Apparently the agreement has significantly changed. The FPP link (from 01/10) says (emphasis added):
Dinwiddie told Forbes that the league’s biggest objection related to the third year of his contract, which gives him leeway to opt out and pursue a more lucrative one. He had promised investors “significant dividends” in the case he did land a richer deal in the third year. Apparently the NBA opposed that aspect, calling it gambling. Dinwiddie has removed this element from the plan and is convinced that the NBA will now let it move forward.
The first article Joey Buttafoucault links to above (also from 01/10) references an article from The Athletic that says (emphasis added):
After months of discussion with the NBA, Dinwiddie, on Jan. 13, will launch his digital investment vehicle, The Athletic has learned. Dinwiddie has made changes to his product and has no longer tied the platform to his NBA contract, according to sources.
Unfortunately that The Athletic article is behind a paywall and I can't read the whole thing, but it sounds like the nature of the investment vehicle is now totally different.
posted by the legendary esquilax at 9:09 AM on January 13, 2020


Ha! So now it's backed by nothing. Aroma of scam: increasing...
posted by Joey Buttafoucault at 9:11 AM on January 13, 2020 [1 favorite]

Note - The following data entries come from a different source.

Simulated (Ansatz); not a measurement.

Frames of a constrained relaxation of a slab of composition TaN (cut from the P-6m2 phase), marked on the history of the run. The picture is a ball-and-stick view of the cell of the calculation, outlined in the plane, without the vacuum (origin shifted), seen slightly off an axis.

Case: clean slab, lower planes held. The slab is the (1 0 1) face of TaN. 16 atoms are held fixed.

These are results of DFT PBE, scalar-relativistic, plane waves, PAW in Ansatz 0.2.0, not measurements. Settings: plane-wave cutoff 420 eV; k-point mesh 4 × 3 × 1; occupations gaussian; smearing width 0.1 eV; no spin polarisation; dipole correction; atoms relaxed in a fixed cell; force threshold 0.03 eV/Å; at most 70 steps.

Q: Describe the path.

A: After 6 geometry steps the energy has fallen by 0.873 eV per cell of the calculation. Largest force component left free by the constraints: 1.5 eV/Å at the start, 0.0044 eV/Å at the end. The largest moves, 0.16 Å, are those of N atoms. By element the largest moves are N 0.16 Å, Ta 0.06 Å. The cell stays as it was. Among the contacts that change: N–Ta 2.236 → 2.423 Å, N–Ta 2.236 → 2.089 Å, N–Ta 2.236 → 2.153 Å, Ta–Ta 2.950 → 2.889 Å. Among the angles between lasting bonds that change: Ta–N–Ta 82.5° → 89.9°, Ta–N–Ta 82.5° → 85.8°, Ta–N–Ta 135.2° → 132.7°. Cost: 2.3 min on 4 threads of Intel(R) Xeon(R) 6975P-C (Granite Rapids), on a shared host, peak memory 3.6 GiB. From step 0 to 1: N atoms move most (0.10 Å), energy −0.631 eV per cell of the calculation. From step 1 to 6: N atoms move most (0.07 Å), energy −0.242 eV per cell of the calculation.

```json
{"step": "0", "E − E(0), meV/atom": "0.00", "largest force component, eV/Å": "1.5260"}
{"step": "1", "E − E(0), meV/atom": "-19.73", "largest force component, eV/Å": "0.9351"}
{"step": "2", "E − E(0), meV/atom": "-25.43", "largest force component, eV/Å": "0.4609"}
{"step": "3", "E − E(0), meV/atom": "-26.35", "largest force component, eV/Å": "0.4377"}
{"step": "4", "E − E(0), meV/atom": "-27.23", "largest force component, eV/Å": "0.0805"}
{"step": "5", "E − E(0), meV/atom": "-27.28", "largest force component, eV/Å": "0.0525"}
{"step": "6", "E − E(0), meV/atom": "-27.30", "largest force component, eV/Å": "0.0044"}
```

"And in market news today, Russell Westbrook coins (ticker:OUTFITZ) were up 4 points on the back of the announcement of his new-spring fashion catalog, while Steve Adam coins (ticker:GRIZ) crashed when he announced he'd been appointed as NZ's Ambassador to the USA, and would now only make infrequent appearances for the Washington Generals."
posted by inflatablekiwi at 9:46 AM on January 13, 2020


Maybe this didn't work out, but I wonder if this points the way to the (grim, as usual) future. In the near-future setting of Mary Doria Russell's excellent sci-fi novel The Sparrow, investors can provide money and resources to promising children in return for dividends from their work as an adult, a kind of neo-indentured servitude. Maybe we're heading in that direction and it will look something like what Dinwiddie is trying to do here. I thought I had even read about an actual program along those lines but can't seem to find it. It's not the Thiel Fellowship, which seemed like it but doesn't have the guaranteed return element.
posted by the legendary esquilax at 9:49 AM on January 13, 2020 [2 favorites]


I just can't imagine getting paid that much and wanting to get still richer by questionable means. He's no different than any other capitalist in that regard but yikes.
posted by klanawa at 9:51 AM on January 13, 2020 [1 favorite]


Why are use the word “tokenize” instead of the word “securitize”?
posted by Jon_Evil at 10:02 AM on January 13, 2020


Token people are fighting hard not to have tokens classed as securities. A largely losing battle, to date, but not one the promoters of any given scheme are going to give up on up front, I don't think.
posted by praemunire at 10:35 AM on January 13, 2020 [5 favorites]


Why are use the word “tokenize” instead of the word “securitize”?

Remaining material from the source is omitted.